MLOps Starts With Training Data Management

Superb AI Inc. company logo

Superb AI

2021/2/9 | 8 min read
Q&A with Superb AI’s Tech Advocate, James Le, and Chief Research Officer, KH Kim, on how training data management is foundational to MLOps

Leading this interview is James Le, Tech Advocate for Superb AI, a Y Combinator-backed company that radically improves AI production workflows with an advanced training data management platform. James completed his MS. in Computer Science from Rochester Institute of Technology, where his research lies at the intersection of deep learning and recommendation systems. His professional experience spans across data science, product management, and technical writing.
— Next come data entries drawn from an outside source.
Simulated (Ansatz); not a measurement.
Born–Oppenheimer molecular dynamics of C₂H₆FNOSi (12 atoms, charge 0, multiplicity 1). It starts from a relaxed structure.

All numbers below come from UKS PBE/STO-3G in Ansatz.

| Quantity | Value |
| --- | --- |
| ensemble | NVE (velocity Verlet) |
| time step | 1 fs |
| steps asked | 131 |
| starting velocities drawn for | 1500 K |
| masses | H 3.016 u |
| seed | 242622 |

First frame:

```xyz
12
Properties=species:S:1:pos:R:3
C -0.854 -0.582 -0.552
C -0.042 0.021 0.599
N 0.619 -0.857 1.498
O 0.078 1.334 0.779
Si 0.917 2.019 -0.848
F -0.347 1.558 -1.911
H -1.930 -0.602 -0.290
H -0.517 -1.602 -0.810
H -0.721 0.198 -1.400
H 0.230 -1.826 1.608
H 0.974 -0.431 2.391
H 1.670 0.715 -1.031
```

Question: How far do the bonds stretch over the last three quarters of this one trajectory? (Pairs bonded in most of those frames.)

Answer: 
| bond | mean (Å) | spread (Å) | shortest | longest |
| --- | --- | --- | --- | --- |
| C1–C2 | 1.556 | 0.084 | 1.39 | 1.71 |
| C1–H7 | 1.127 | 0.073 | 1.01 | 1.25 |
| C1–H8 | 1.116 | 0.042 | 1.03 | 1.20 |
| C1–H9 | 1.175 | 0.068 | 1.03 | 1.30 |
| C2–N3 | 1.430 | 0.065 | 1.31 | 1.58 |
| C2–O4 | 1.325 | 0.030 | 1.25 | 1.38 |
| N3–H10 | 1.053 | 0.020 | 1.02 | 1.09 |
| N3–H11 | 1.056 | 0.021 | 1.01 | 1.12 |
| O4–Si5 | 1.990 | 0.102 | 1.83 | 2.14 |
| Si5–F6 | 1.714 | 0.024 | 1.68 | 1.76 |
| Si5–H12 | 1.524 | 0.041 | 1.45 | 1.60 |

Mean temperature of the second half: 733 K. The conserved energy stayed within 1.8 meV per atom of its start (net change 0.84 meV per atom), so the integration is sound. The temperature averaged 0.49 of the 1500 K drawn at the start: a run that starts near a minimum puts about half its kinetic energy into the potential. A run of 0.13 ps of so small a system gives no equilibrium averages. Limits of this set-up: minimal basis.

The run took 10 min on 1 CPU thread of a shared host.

KH Kim is the Chief Research Officer for Superb AI and is currently working on Superb AI’s advanced auto labeling technology. He is developing advanced training techniques such as few-shot, transfer and Bayesian deep learning so that any ML team can quickly spin up and train a custom auto-labeling model on the Superb AI platform with limited data points. Along with uncertainty estimation, he hopes to help teams quickly deploy true automation and dynamic active learning workflows.

KH’s journey began like that of any committed ML engineer. Upon completing his Ph.D. in Computer Science from Pohang University of Science and Technology, he held various high profile research roles with Microsoft, Intel, and Samsung. Before coming over to Superb AI, KH was the Lead Algorithm Engineer for StradVision – a well-funded startup focused on building computer vision software for autonomous vehicles. He has published research works on topics such as object detection, semi-supervised learning, and metric learning. Along the way, he has been granted over 100 patents for his work on computer vision.

In this rare interview, KH talks about his time as an engineer, synthesizes his experience in ML/AI development, and shares his observations on the expanding world of MLOps.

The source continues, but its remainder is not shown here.